[MRG] FIX ColumnTransformer: raise error on reordered columns with remainder #14237

schuderer · 2019-07-02T18:11:20Z

Reference Issues/PRs

Fixes #14223.

What does this implement/fix? Explain your changes.

ColumnTransformer silently passes the wrong columns along as remainder when all the following conditions are met:

specifying columns by name (strings),
using the remainder option, and using
DataFrames where column ordering differs between fit and transform

Changes:

Raise a ValueError if column ordering changes while using remainder combined with named columns
Added a regression test
Class doc, param remainder: stated that named columns, remainder and changing column order don't mix.
Class doc, 'Note' section: added text that named columns don't imply that consistent column order does not matter.

Any other comments?

Although the conditional if inside another if looks clumsy, it is there for clarity to distinguish the relevance of the check from the check itself.
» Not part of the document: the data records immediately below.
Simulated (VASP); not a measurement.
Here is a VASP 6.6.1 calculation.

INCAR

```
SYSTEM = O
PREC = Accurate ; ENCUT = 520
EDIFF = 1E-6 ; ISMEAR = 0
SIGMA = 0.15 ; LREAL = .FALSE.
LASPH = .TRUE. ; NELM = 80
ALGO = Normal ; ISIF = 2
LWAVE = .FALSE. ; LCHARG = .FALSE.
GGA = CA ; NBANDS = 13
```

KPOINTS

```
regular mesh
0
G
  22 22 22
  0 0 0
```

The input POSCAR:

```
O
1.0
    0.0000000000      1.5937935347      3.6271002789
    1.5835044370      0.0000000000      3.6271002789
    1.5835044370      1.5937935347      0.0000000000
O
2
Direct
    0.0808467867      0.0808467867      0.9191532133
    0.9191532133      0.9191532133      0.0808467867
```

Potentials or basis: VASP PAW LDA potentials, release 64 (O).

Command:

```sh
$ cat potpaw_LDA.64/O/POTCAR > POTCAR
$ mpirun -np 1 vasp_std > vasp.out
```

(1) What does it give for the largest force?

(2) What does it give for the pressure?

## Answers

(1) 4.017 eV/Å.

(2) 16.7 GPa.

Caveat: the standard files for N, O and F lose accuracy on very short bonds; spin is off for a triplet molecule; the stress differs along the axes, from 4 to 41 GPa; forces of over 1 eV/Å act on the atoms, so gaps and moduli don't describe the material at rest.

@amueller I can't say I am completely satisfied with how I put the columns check squarely in the middle of the transform method. I looked for a good alternative spot for a long time, but one existing function did not know self, the other did not know X, and I did not want to do any restructuring of existing code just yet. Your opinion on this is appreciated!

(This being my first contribution to a major open source project, I appreciate tips on what I should do differently or should have done better.)

schuderer · 2019-07-03T08:59:49Z

I have trouble understanding what exactly is behind the failed CI tests. I apparently have worsened test coverage in my fix -- although the regression test I added enters the conditional branches I added. In addition to that some azure-pipelines tests fail after 15 minutes with Cmd.exe/Bash exited with code '1', and I can't find any pointer in the logs about what exactly went wrong (except that some workers failed to return coverage data).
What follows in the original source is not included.